Hydrogen: The swiss-army knife element

Bjørn Simonsen

CEO
Saga Pure

22nd December 2020

Key points

Hydrogen sits at the intersection of nature and technology
The story of Nel is the story of the development of the hydrogen industry
Hydrogen is a solution 13.7 billion years in the making

It can be said that the story of Nel Hydrogen tells the story of the development of the hydrogen industry itself. And who better to tell that story than the “Professor” himself, Bjørn Simonsen? Although he’s no longer officially a member of the Nel team, like our podcast co-host, Rob, Bjørn is very much still an honorary member of Team Purple. So we were happy to have him as a guest on the show and as a guest author on our blog.

Without further ado, we give you the story of Nel, as told by Bjørn Simonsen…

The story of Nel is in many ways the story of how we humans have gradually managed to make use of this swiss-army-knife element (first coined by IAEE) here on earth – or potato, as we’d refer to it in Norway – since we Norwegians like to use potatoes for everything.

In Nel, we (and, yes, I’ll probably be saying “we” for a while yet!) have been developing hydrogen technologies for almost a century. I find it fascinating that the start of Nel back in the 1920s was already with electrolysis on the several hundred-megawatt scale – and with abundant renewable energy as the big enabler. Only a handful of those mega plants were built before natural gas took over as a cheaper source of hydrogen. Ironically, now almost one hundred years later, the world has come to the conclusion that what we did back then wasn’t such a bad idea after all, or in other words: renewable hydrogen strikes back.

Up until the mid-70s, Nel was an integrated part of Norsk Hydro, which started as a pure-play fertilizer company (today known as Yara). After the brief merger of Hydro with Statoil, Nel then ended up, for a period of time, being owned wholly by Statoil (today known as Equinor, Norway’s biggest oil and gas company). Interestingly enough, their pension fund is what’s left of that ownership, but I’m willing to bet that it very likely has been their best investment so far.

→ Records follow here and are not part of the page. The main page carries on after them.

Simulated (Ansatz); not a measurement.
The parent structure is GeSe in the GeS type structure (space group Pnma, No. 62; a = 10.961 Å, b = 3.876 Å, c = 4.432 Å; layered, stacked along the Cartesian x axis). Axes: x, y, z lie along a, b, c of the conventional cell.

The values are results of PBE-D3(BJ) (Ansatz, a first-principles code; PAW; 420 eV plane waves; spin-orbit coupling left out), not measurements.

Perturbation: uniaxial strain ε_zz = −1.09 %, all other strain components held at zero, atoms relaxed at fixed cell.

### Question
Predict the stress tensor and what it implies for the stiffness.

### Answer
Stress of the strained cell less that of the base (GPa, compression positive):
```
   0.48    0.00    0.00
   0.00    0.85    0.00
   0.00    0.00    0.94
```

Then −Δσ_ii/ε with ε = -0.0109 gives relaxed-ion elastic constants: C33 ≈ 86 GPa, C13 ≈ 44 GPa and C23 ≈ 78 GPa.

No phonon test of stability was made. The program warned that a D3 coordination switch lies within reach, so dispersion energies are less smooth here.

In 2014, when I joined the company, Nel became the first hydrogen company to be listed on the Oslo Stock Exchange. Since then, we (there it is again!) have grown to become one of the leading fueling station manufacturers after the acquisition of H2 Logic in 2015, and then the world’s largest electrolyser manufacturer after the 2017 acquisition of Proton OnSite. It’s truly been an exciting journey for both employees and shareholders, and it seems the fun surely is continuing.

 

Parallels with the development of the global hydrogen industry

Put simply, the global hydrogen industry has evolved over two axes – first as an input factor, or ingredient in for example ammonia/fertilizers – then as an energy carrier for mobility/energy purposes.

Nel has, as mentioned, been involved in the entire development – from its early beginnings until today – and we’ve consistently been a pioneer within the field, with many world firsts. This both with regards to industry – with the several hundred megawatts of electrolyser capacity installed in Norway – to the world’s first publicly available hydrogen fueling station which opened in Reykjavík in 2003. And let’s not forget the world’s first power-to-gas project when 10 households on the island of Utsira off the west coast of Norway (actually quite close to where I grew up) ran solely on wind energy and hydrogen for several years. And not to brag (ok, maybe just a little), but through our Proton side of the company, we were also the first to offer PEM electrolysers to the market, back in 1996.

Nel has steadfastly built upon our leadership position through a proud history of continuous technology development. This in addition to being the first at adopting new fueling standards, certifications, as well as continuous technology innovations, both within electrolysis and fueling.

 

Looking forward

Ten years ago, the technology wasn’t ready. Now it is.

Ten years ago, renewable hydrogen was too expensive. Now it can outcompete fossil fuels.

Ten years ago, the world thought batteries and renewables would solve all our emission issues. Now we know we need hydrogen not only to get to zero, but that it will be a big part of the solution.

We are at a point where it has become inevitable, and where other megatrends have been pushing hydrogen forward over the last decade, hydrogen is about to become a megatrend in and of itself.

Hydrogen is a solution 13.7 billion years in the making, and I find it endlessly fascinating that we, at this specific point in time, are at a stage where we can harness the power of what the universe has used as the preferred fuel and building block since dawn of time.

I’m very proud that Nel, as a technology leader, has played – and I’m sure will continue to play – a key role in enabling just that; both for industry and mobility.

And hopefully, I can contribute to continue accelerating that transition also in my new role.